Father Bechtel wrote:
When you write what you write on the subject of Abortion, you forget that mothers do NOT have the right to murder their children. Tell me: do you feel the government should get involved if a mother tries to murder her child outside the womb? If so, what is the different INSIDE the womb? Why should the government forbid a mother to murder her child outside the womb, but all bets are off INSIDE the womb? Why does it magically become the mother's "choice" when talking about INSIDE the womb? What is the difference in your mind?
Also Steve, with all due respect-you can't claim to be against abortion, and at the same time believe a women "has the right to choose" Such is an oxymoron. It just doesn't work. If you believe the "choice" should be left up to the mother, then you are by definition pro-abortion.
In response...There is a distinct difference between what a mother does to something inside of her body and what a government does to a functional human being outside the body. I say this in large part because a person can have morality, but governments are (at least in my opinion) amoral. By that measure it's reasonable to argue questions of morality when it comes to issues such as:
- When exactly does a new life being?
- What happens if there is a choice between the life of a mother and that of something inside her body?

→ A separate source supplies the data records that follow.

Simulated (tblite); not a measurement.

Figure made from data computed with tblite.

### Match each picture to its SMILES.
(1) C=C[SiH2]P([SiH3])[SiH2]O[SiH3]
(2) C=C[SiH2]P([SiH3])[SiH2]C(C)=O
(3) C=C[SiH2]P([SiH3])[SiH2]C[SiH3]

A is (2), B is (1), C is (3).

While we may have differing opinions on the answers to both questions I can still respect your moral position...even if you don't respect mine. Conversely, I can not accept a moral position that a government has the "right" to end a life. Governments simply don't have any morality. Put another way, I can argue that people of good conscience (again, because people can have a conscience) can differ on questions about abortion, I don't believe the same about the death penalty. If Father, in your estimation, that makes me "pro choice", then so be it. You will not find me arguing for abortion on demand...but you will not find me marching against it either. I'll leave the world of black-n-white to the Church.
Father Bechtel wrote:
For example the people will claim "You darcen't speak out against abortion becasue of 'Seperation of Church and State'" ironically will DEMAND that the Church speak on on the "right to health care" or the "right of people to have housing" or the "right of people to immigrate" or whatever social justice issue happens to be in vogue and trendy at the time.
In response...I have not argued that a Church (or "the Church") shouldn't have the right to speak out about issues; to the contrary, I encourage it...to the extent that it carries not more weight than anyone or anything else does. While I will point out the hypocrisy of Bishop Martino's forceful denouncement of anything that isn't anti-abortion but relative silence when it comes to the death penalty (side note...I have heard of Bishop Martino's admiration for former Senator Rick Santorum, which is odd since the former Senator consistently voted against Church teaching in support of the Federal death penalty...but so I digress) I would never argue that he doesn't have the right to express his opinion. My point is this: Joseph Martino is a man, just as David Bechtel is, just as Stephen Albert is; none of the three of us should have any more ability to shape public policy than the other simply by virtue of our respective employers.
By the way, I don't believe that healthcare is a "right", but as I noted in the original post I view it as a shared obligation on the part of both individuals and the government. Some very liberal individuals may view that as being cruel, but so be it.
Father Bechtel wrote:
I am not sure I fully agree with you here, but for the sake of argument let us assume what you have written is true.
In response...Of course it is true, as true as any set of personal opinions can be. In some respects, this is your most interesting comment Father Bechtel. I fully know that my opinion on the subject of abortion puts me at odds with the position of the Church. I wrote it. The scary part Father? I'll bet that many, many Catholics have similar opinions, but simply will not state them out loud out of sheer fear. Is that what the Church as become? Are we back to the Middle Ages when people never disagreed with the Church out of fear that Cardinal Biggles and Cardinal Fang would come and impose a Spanish Inquisition (sorry for the bad Monty Python reference)? I'll argue that the Joseph Martino's of this world have failed to act as Good Shepherds simply because they choose to lead by dictation, not persuasive Faith and example.
Therein lies the real rub Father Bechtel: The Church, at least in the guise of the "pay, pray and obey" faction, wants to impose absolute rules and require absolute obedience, but yet they act with surprise, shock and anger when some simply don't go along. Talk about contradictions! I know, I know, we are talking about God here, so absolutes apply, right? Well here's my counter point: Faith, at least as I understand it, should be in God, not in men (including Joseph Martino who seems more interested in personal obedience than anything else).
Thanks for the mental push-ups Father!